Weak

I’m frequently frustrated when I encounter other people on the sidewalk. More specifically, when I’m walking on my right-hand side of the sidewalk, and someone is walking towards me on their left-hand side (or when groups of people walk towards me walk while standing shoulder-to-shoulder), I get annoyed if they don’t make space by the time we get into collision range of each other. The depth of my understanding of my response in these situations has been that I don’t like it when other people try to control me.

I’ve resisted people trying to control me most of my life. I have a history of rejecting authority and being rebellious and defiant. I always thought it was simply about resisting control. Recently I got to discover this a little bit deeper.

At work, I’m participating in a book club with some coworkers. We’re reading Brené Brown’s Daring Greatly. Yesterday we reviewed chapter 3, which is heavily focused around shame.

The shame that men experience is something that was discussed in this chapter. A common theme here is that many men feel shame around being perceived as weak.

While reading this chapter, I reflected on my experiences with encountering people on the sidewalk. I never thought about how this or my other forms of resisting control were related to shame. But if I explore my fears and thoughts around this, I can see how it’s true.

I feel like making way for other people is one way to elevate them above me, and lower me below them. I fear that it will be perceived as an invitation for people to stomp on me in the future. And if I put myself at the bottom of the food chain like this, no one will want to have anything to do with me.

Another common theme from this chapter was that shame gets its power from evading language. I found it interesting how for a long time, I never looked at these reasons hiding beneath my avoiding control.

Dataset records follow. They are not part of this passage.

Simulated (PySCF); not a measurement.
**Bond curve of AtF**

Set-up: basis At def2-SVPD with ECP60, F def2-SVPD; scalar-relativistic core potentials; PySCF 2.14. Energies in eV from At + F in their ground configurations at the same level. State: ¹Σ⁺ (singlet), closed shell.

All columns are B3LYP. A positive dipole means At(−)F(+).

So this morning when someone bumped into me in the madness to get on the train, I caught myself putting my shields up. I started to name the shame and engage myself in a conversation about it.

In that moment, I could choose to be kind because that’s how I’d like to be, or I could choose to be unkind because I’m afraid that people may see me as weak. In hindsight, I find it funny how much I struggled with myself over that choice despite thinking the right answer was so obvious. But at least now I’m starting to be an active participant in these conversations with myself. I think that’s a step forward.